Apple sells particular versions of its hardware in different countries and regions around the world. For iPhones, it has to do with the cellular frequencies in use by carriers. For laptops and other computers, it’s about the built-in or USB-connected keyboard.
But can you use any model of iPhone with any model of Mac? Generally, the answer is yes. Apple doesn’t lock devices by country or region to each other. A German phone doesn’t need a German MacBook Pro (although a German keyboard may be tricky for a non-German speaker to master).
As long as an iPhone is unlocked, it can be used with any carrier. Swap in a SIM for another network, and you can be up and running—a common tactic for travelers who want to get local cellular pricing when they travel among different countries.
Phones brought across regions might not work at the highest potential speed if they don’t support all the 4G LTE frequency ranges in the local area, however. You can find out more about LTE cellular compatibility by country at a page in which Apple exhaustively details support. You can also check which region your phone is designed for by looking for its product ID on this iPhone model number page. (The exception, however, is that you need to buy the U.S./Canada model of iPhone to use it with Verizon and Sprint, which rely on an older standard, CDMA, for their 2G and 3G networks.)

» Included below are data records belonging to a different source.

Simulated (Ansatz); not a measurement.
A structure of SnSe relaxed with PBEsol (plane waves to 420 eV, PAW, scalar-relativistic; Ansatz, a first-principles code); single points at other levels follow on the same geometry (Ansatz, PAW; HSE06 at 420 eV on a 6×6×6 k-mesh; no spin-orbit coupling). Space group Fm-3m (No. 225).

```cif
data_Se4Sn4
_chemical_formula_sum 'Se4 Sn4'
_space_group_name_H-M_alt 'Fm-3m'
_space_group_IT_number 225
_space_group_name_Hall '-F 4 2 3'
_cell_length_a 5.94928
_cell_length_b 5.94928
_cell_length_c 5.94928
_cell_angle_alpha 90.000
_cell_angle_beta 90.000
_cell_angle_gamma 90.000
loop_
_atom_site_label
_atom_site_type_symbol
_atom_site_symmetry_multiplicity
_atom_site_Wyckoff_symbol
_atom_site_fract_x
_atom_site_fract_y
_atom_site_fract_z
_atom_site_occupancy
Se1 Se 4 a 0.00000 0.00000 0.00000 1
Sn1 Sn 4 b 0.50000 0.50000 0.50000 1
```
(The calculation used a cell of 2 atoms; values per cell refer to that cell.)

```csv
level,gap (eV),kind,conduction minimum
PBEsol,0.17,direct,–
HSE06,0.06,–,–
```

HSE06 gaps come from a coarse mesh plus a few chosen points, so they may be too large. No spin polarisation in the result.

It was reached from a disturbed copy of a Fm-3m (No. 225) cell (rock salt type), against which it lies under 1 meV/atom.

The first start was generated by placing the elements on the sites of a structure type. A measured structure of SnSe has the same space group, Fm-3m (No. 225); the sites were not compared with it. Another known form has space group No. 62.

Macs can be used worldwide without any limitation, as the operating system is universal, allowing switching languages, scripts (the characters of a language, which may be used among multiple languages), keyboard inputs, currency units, and other elements in software.
The catch: Apple ID
To access Apple’s services fully, particularly paid subscriptions and purchased media and apps, both devices have to share the same Apple ID for iCloud or Apple stores or both. Apple IDs are essentially country locked, and have limits on how often they may be switched among different countries.
Frequent travelers may want to maintain separate Apple IDs with payment addresses in each country they regularly stay in—though that’s not much of an issue as I write this.